Greek crisis: Papandreou promises referendum on EU deal

Prime Minister George Papandreou delivers a speech to the Greek Socialist party (31 Oct 2011)
Image caption Prime Minister George Papandreou says he will respect the will of the Greek people

Greece will hold a referendum on a new European Union aid package intended to resolve the country's debt crisis, Prime Minister George Papandreou says.

Last week eurozone leaders agreed on a 100bn-euro loan (£86bn; $140bn) to Athens and a 50% debt write-off, in a effort to tackle the euro crisis.

But there have been large-scale protests in Greece against austerity measures demanded by the EU.

Analysts say a referendum could derail the wider deal on the euro debt crisis.

The Greek rescue package is a key part of the agreement reached last week after marathon talks between eurozone leaders.

They said banks holding Greek debt accepted a 50% loss, the eurozone bailout fund will be boosted to about 1tn euros and banks will have to raise more capital.

The Greek plan has rattled the financial markets.

The FTSE 100 in London opened 2.2% lower, the Dax in Frankfurt fell 3.5% and the Cac-40 in Paris dropped 3.4%.

This came in the wake of sharp falls on Monday, when the main European indexes closed lower by around 3%.

In Asia on Tuesday, the main indexes in Japan, Hong Kong and Australia all closed down by at least 1.4%.

'Final say'

Opinion polls in Greece show that most people do not support the austerity deal.

Mr Papandreou told a meeting of his governing Socialist party that Greek people would have the final say on the package, which is designed to reduce Greek debt by about 100bn euros.

"The command of the Greek people will bind us", he was quoted as saying by AFP news agency.

He set no date for the referendum, but indicated that it would be held after details of the deal have been finalised with the EU and the country's creditors.

It is a big gamble for Mr Papandreou, who will argue that it is in Greece's national interest to support the deal, the BBC's Europe editor Gavin Hewitt reports.

But our correspondent says that many people in Greece say they prefer the chaos of default to years of hardship.

The junior party in Germany's governing coalition has criticised the referendum plan.

The parliamentary leader for the Free Democrats, Rainer Bruederle, said a No vote would mean the Greek government was declaring bankruptcy.

"This sounds to me like someone is trying to wriggle out of what was agreed - a strange thing to do," he told the Deutschlandfunk radio network.

The referendum is another hurdle for the eurozone to get over, says the BBC's Matthew Price, in Brussels.

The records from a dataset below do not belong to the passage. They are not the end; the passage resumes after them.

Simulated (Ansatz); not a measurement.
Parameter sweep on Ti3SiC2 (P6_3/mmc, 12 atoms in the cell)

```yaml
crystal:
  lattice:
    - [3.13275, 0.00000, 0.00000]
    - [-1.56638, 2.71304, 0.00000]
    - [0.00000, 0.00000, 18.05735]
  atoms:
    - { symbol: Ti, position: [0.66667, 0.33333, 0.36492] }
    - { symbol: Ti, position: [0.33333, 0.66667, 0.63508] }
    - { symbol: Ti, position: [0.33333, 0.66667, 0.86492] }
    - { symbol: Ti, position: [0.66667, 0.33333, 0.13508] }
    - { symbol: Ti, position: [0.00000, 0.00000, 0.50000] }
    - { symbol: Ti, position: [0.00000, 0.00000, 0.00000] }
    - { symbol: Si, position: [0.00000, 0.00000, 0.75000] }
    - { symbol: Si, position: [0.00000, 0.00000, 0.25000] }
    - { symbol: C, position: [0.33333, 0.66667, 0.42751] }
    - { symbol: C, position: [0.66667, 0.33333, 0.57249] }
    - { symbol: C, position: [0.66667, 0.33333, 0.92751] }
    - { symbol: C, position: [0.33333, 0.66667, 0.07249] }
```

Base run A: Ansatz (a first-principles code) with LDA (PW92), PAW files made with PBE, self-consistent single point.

It comes at a bad time for the eurozone and those who hoped the crisis was being contained, he adds.

Last Friday, there were protests in several cities around Greece.

An important annual parade was cancelled in Thessaloniki after demonstrators blocked the route and shouted insults at President Karolos Papoulias.

Socialist dissenters

Many Greeks believe the government has gone too far in allowing the EU and the International Monetary Fund (IMF) to dictate the austerity measures needed to secure the bailout.

Mr Papandreou has also faced growing dissent from within his own Socialist party over the impact of the measures.

The party's approval ratings have plunged and its parliamentary majority has been cut by several defections to other groups.

Analysts say the promise of a referendum allows Mr Papandreou's government, which has born the brunt of public anger over the austerity measures, to pass responsibility for the country's future to the Greek public.

"The new agreement will be submitted to parliament for approval and then submitted to the judgment of the Greek people," Finance Minister Evangelos Venizelos told the Antenna TV channel.

"The Greek people can, of course, say no but must bear in mind the consequences of that decision."

Opposition parties said the government had only announced the referendum to avoid having to call an early general election.

"The prime minister is trying to buy time," said Costas Gioulekas from the right-of-centre New Democracy party.

"We want clear solutions. And a clear solution is obvious: elections."